Flat Out on the Flats
A pair of old salts return to the Bonneville SaltFlats
Story by Mike Seate Reprinted with permission Iron Works April 2001
Despite all their early success on the salt, neither Riley nor Morrow ever imagined that, come the year 2000, both would work the salt surface again, setting two new records aboard a new Twin Cam 88 street bike. The bike was entered by Carl’s Speed Shop (Daytona Beach, FL), and ridden by Riley. Actually, during the Y2K run, the Carl’s Speed Shop team set six land speed records at the Southern California Timing Association/BNI sanctioned event. Moreover, in the unlimited class, Morrow’s son Doug rode the shop’s modified Sportster, powered by a big-bore 113-cubic-inch engine, to a fastest one way speed of 178.248 mph. Later Doug took the shop’s other bike, Top Gun, to two more records. That Sportster-based racer, powered by a 99-cubic-inch mill, shook the salt at 158.309 mph and 164.519 mph respectively. Not to be outdone, the 59-year-old Riley rode the Carl’s Speed Shop 95-cubic-inch Dyna roadster to a pair of world records at 157.604 mph and 156.738. The bike, it’s worth noting, was street legal, too.

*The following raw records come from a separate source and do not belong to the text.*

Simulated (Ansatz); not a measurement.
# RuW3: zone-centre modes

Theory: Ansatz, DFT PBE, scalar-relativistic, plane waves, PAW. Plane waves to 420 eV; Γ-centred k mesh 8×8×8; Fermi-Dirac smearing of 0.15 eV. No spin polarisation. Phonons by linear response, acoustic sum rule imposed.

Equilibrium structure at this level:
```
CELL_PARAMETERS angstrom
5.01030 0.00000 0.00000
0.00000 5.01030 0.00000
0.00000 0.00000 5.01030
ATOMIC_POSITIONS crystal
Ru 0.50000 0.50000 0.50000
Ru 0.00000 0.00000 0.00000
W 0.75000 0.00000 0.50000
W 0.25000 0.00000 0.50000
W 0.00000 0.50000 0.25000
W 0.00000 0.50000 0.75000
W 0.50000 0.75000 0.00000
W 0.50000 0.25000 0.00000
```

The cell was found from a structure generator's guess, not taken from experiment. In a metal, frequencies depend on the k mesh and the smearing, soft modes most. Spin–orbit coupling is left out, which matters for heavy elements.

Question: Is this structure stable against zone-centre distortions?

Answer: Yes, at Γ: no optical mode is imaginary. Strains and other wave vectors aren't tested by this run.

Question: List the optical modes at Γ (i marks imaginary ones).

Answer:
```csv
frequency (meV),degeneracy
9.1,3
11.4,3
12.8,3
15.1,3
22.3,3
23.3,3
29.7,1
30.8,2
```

And these records came after a five year absence for Morrow and a quarter of a century hiatus from the racing saddle for Riley. Talk with riders and crews who have blazed their own paths across the hard, white salt and they’ll speak of the continuous trial and error, not to mention countless hours of tuning, that is typically required to set land speed records.
Indeed, Morrow and Riley agree that Bonneville isn’t about prize money because, well, there is none. And racing on the Salt Flats is not necessarily about gaining fame either, although a fair bit of notoriety can be achieved. Instead, racing at Bonneville is a lot like mountain climbing, you do it for the love and exhilarating feeling that it has to offer.
“I do it just for something I can hang my hat on, and say I did it. When other shops brag about their dyno figures and horsepower, we say, ‘look at our accomplishments (on the race track),”’ said Morrow.
For Riley, a weekend spent in search of the doubleton as they used to call 200mph runs is still a matter of simply loving speed. “I’ve always enjoyed drag racing, and when I first starting running my Sportsters on the quarter-mile back in ‘54,I always wanted to see what would happen if you just left the throttle open a little longer,” Riley said with a laugh. The place to realize that dream, Riley soon figured out, was at Bonneville.